The Amherst Symphony Orchestra opened its season on Saturday, Sept. 27 with a fresh and inspiring performance. The season preview concert, dedicated to the Amherst class of 2018, was titled “Vienna: City of Music, City of Dreams” and directed by Mark Swanson.
What set this concert apart from previous performances was the overwhelming amount of first-year musicians involved. The audience entered Buckley Recital Hall to see only about half the orchestra members sitting in their seats, practicing their parts. The remaining chairs onstage were empty, to be filled with new students. Only when they entered did the orchestra gain its full power and confidence. The 70-some member orchestra prepared five pieces over the course of three and a half weeks. They treated the audience to one and a half hours of music, a selection that “every musician has dreamed of playing,” said concertmaster Matthew Chow ’18.
The performance began with Back’s “Toccata & Fugue in D Minor” delivered in a way far different than what the piece is usually known for. Arranged by Leopold Stokowski in the 20th century, this composition has a specific modern feel. The famous organ piece was adapted for a symphonic setting instead of the grating keyboard instrument, making it seem less archaic and much more accessible.
Johann Strauss, Jr.’s “By the Beautiful Blue Danube,” a piece that was the unofficial Austrian anthem, followed the opening of the show. During this composition, the gestures of the conductor gracefully led the orchestra from quiet melodies to tense preparations for a final breath of relief and joy.
Afterwards was an excerpt from the suite to Richard Strauss’s opera “The Knight of the Rose.” The contrast between the soft, lolling romantic portions and the almost-discordant thunderstorm at the conclusion of the piece produced a powerful dynamic. Just when it seemed that the music couldn’t get louder, it did. As the powerful notes hypnotized the audience, conductor Mark Swanson dropped into a squat and the symphony quieted accordingly, jolting the audience from its trance.
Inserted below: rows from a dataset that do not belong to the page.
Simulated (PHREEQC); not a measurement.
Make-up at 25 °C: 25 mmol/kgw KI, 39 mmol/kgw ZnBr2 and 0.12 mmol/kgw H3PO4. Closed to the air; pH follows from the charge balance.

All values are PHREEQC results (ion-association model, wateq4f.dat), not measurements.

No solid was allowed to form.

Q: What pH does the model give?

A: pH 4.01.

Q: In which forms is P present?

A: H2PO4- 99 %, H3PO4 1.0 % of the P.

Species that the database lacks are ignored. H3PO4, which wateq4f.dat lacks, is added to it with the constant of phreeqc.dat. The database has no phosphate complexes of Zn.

The penultimate excerpt from Movement II of Gustav Mahler’s “Tempo di menuetto” was a joy to listen to. Judging from the musicians’ faces, it was also a joy to play. As the final notes fell into a profound silence, the orchestra members jointly smiled — either from a job well done or from their instruments’ power.
The concert concluded with Brahms’ “Movement IV: Allegro con spirit” from “Symphony #2 in D Major.” This piece felt as though the instruments were engaged in a tense discussion that created melodies both familiar and revitalized through young talent and new hands.
It was those young talents that made the concert so memorable. Between pieces, Swanson noted that the total amount of years of lessons taken by the orchestra all together amounts to 670 years. Even the performers themselves seem to be constantly surprised by each other’s abilities.
“This is a really challenging repertoire and we sound really good, even [when] sight reading! I was totally impressed, and I am still totally impressed,” said flutist Krista Goebel ’18, one of the first-year representatives of the orchestra. Many first-years came from disjointed, cutthroat and impersonal high school orchestras. They were not expecting the Amherst Symphony Orchestra’s fun, relaxed, nonjudgmental attitude.
Part of this positive vibe comes from the director and conductor. Mark Swanson is unanimously described as passionate, demanding and respectful. He respects other commitments and other hobbies. Although his passion and energy is intense and awe-inspiring from the audience’s point of view, it “was difficult to take seriously the first few rehearsals,” said bassoonist Eunnie Lee ’18. “He tries to disguise himself as a college student. It’s been such a positive experience. He goes ‘conductor-snarky’ when people screw up, but he can quickly build up positivity after.” He has many methods of transforming the efforts of a huge group of people into a united sound. He offers sectional master classes outside rehearsals so woodwinds, brass or violins can play together w form a cohesive unit.
“It’s the sectionals that really put together our piece,” said violinist Grant Park ’18. Additionally, during rehearsals, Swanson stands in places other than the central position, which forces each section to listen to the other ones, uniting the orchestra as a whole.
But this coherency was not created overnight. Five pieces over three and a half weeks makes for a hectic, breakneck rehearsal pace. One of the pieces was introduced a week before the concert and could be polished to be audience-ready.
The audience appreciated this show of passion, force and unity in music with a standing ovation lasting several minutes. “That was cool, really cool,” said Tim Adams UMass ’17 after the final bow. Other audience members agreed.
“Orchestral music [opens] your heart,” said Iris Zhang ’18.
Luckily, this concert was only a preview. The Amherst Symphony Orchestra’s 2014-2015 season has officially begun. The group plays next on Friday, Oct. 24 at 8:30 p.m. It will perform a program entitled “Signature Series #1: The Three B’s: Back, Beethoven, and Brahms” in Buckley Recital Hall.